By Mary Aviles
Last month, Sandra & I attended the Marketing Research Association’s Corporate Researchers Conference (CRC) in St. Louis. We were thrilled to share the stage with Stephenie Gordon of Schlesinger Associates and Jill Donahue from Nestle Purina North America–two of the most entertaining and supportive colleagues I know! Among the many highlights, I LOVED the Wells Fargo session (a study in how to do authenticity right and capitalize on historic trends), the Hallmark session (she was CHOCK full of practical, ingenuous, affordable nuggets), the Gongos session (loved that it was in Prezi and found his concept of CONSUMAN and the Chief Aggregator function in companies intriguing).
Chasing CRC St. Louis with TEDXDetroit, I spent the whole week learning about fostering innovation–and the timing felt like a significant point of inflection. Undoubtedly, the atmosphere of both conferences was incredibly upbeat and invigorating. In addition to stimulating my intellect, I kept thinking about how elemental individual personal mindset is in achieving organizational goals.

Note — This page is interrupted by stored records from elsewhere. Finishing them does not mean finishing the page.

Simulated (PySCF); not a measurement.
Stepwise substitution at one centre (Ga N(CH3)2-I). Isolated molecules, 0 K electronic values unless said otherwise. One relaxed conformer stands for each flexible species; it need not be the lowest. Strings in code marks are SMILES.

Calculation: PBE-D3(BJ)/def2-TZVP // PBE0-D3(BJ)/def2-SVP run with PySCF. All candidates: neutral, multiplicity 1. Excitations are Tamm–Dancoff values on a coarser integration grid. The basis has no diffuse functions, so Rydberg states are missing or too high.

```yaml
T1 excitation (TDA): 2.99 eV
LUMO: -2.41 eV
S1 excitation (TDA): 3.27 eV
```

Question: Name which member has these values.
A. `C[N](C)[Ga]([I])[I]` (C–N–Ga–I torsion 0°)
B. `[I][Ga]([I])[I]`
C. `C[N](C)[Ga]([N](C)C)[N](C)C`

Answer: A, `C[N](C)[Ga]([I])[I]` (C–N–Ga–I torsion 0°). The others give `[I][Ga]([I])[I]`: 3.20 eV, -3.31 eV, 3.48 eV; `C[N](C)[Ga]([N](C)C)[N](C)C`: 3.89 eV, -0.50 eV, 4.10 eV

The power of an individual’s mindset was ever present at TEDXDetroit. First, Rita Fields spoke about her experience surviving poverty and she advised us to, “Live with your future selves in mind.” Then, Push Goddess, Sharina Jones, shared her story of overcoming her own personal tragedy by encouraging those around her. She talked about work she’d done–essentially resulting from observational research–to help equip children with wheelchairs so they could get to school in countries where they had none. The incredible epilogue to her talk was when 11th grade student, Alden Dean, followed with his own talk about designing a wheelchair stroller for disabled parents in his high school applied STEM class.
With both organizational and individual impact in mind, I was left wondering: I’m only one person. And, I don’t work in a large organization. As a consultant, often working alone in my home office, what can I do to inspire change?
Two answers surfaced during a walk with a friend.The link between walking and creativity is not new. And, I typically walk with friends–many of whom are professionals who work in different functional roles across several disparate industries. It occurred to me that these walks often involve active discourse, something like the lab or the network Trendwatching suggests here. My walking partner shared that she’d been so encouraged by the story I told her about Wells Fargo’s public relations research that she was looking for a way to apply it in her own organization! I often feel that way at the end of these walks, equipped with something new and immediately applicable, reinforcing the TED mantra that “fresh inputs really do lead to fresh ideas.” And, it’s powerful to feel like I have the ability to make even a little positive impact on someone’s day.
The second answer to what I can do is embedded in the first. I can approach both my professional and personal lives with enthusiasm and genuine appreciation. I keep a quote up in my office to remind me of this:
“It is a miracle if you can find true friends, and it is a miracle if you have enough food to eat, and it is a miracle if you get to spend your days and evenings doing whatever it is you like to do…think about the miracles in your own life, and be grateful for them.”